The fruit weevil Listronotus appendiculatus is the insect species chosen for the control. The weevils feed on both the seed and fruit of Sagittaria which is an important step to containing it without reliance on chemicals, improving the health of waterways and agricultural productivity.  

Fruit-feeding weevils have been reared in AgriBio facilities in Victoria and NSW and have been released in over twenty "nursery" sites in late 2021 and 2022. Weevils are left at "nursery" sites for populations to build before being collected and transferred to other infestations.

The  Australia-first release of 50 weevils was at YACTAC's 'Fruit-feeding weevil workshop' on March 8th, 2022. It was attended by representatives of 11 organisations: YACTAC, Agriculture Victoria, Edward River Council, Murray Irrigation, Murrumbidgee Irrigation, Murray River Council, Berrigan Shire Council, Edward Wakool Angling Association, Yarkuwa, Ricegrowers' Association and Murray Local Land Services. 

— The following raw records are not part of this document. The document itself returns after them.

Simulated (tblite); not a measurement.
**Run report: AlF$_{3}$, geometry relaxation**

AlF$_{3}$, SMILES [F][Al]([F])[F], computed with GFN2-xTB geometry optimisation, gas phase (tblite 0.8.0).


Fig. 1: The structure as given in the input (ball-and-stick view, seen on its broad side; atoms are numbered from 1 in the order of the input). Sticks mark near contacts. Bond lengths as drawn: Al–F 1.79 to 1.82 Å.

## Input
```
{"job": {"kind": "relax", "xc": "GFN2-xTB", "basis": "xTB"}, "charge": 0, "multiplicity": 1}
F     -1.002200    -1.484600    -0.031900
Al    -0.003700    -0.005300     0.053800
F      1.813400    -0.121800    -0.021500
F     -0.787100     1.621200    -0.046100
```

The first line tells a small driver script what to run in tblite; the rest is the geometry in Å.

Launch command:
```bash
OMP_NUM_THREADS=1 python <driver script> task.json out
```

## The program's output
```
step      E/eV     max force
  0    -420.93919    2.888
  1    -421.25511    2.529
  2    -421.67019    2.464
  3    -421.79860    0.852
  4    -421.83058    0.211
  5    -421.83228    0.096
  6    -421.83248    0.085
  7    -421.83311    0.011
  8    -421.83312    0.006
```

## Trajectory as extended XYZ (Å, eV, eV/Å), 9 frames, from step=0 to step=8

The program is the result of 17 years extensive research. Researchers have conducted stringent testing of the weevils over the last five years to ensure releasing them poses no threat to native species or other important plants in Australia. 

Senior Research Scientist, Agriculture Victoria Dr Raelene Kwong said "This is a great example of advanced bioscience helping provide a long-term sustainable solution."